Thread: Suppose that g(t)...

1. Suppose that g(t)...

Suppose that g(t)=24te^kt for t> 0,where k is some constant.Find an appropriate value of k .

2. Originally Posted by mathcalculushelp
Suppose that g(t)=24te^kt for t> 0,where k is some constant.Find an appropriate value of k .

I think an appropiate value of k could be k = 2, though k = 4 is cutter and k = 345 is, naturally, very handsome.

Don't you people check your own posts??

Tonio

3. Originally Posted by mathcalculushelp
Suppose that g(t)=24te^kt for t> 0,where k is some constant.Find an appropriate value of k .
$\displaystyle k = ln(2)$

The question is extremely vague

4. We need to find the value of k for which g has a horizontal tangent line where t=3.

5. Originally Posted by tonio
I think an appropiate value of k could be k = 2, though k = 4 is cutter and k = 345 is, naturally, very handsome.
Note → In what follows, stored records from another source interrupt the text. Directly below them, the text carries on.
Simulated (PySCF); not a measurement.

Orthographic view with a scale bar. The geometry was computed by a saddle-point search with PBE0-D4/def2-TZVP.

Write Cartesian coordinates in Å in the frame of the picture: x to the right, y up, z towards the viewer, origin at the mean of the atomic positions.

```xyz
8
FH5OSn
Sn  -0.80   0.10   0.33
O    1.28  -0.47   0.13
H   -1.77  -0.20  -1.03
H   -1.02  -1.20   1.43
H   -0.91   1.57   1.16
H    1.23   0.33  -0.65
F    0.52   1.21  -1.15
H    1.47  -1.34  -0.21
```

Don't you people check your own posts??

Tonio
Originally Posted by mathcalculushelp
We need to find the value of k for which g has a horizontal tangent line where t=3.
That makes more sense

We need to find g'(3) in other words and for a horizontal line g'(x) = 0

Use the product rule and the chain rule on g(t)

Spoiler:
$\displaystyle g(t)=24te^{kt}$

$\displaystyle u = 24t \: \rightarrow \: u' = 24$

$\displaystyle v = e^{kt} \: \rightarrow \: v' = ke^{kt}$

$\displaystyle g'(t) = 24e^{kt} + 24kte^{kt} = 24e^{kt}(1+kt)$

$\displaystyle g'(t) = 24e^{kt}(1+kt)$

$\displaystyle g'(3) = 24e^{3k}(1+3k) = 0$

In $\displaystyle \mathbb{R}$ $\displaystyle 24e^{3k} > 0$ so it provides no solutions so $\displaystyle 1+3k = 0$ which gives $\displaystyle k = -\frac{1}{3}$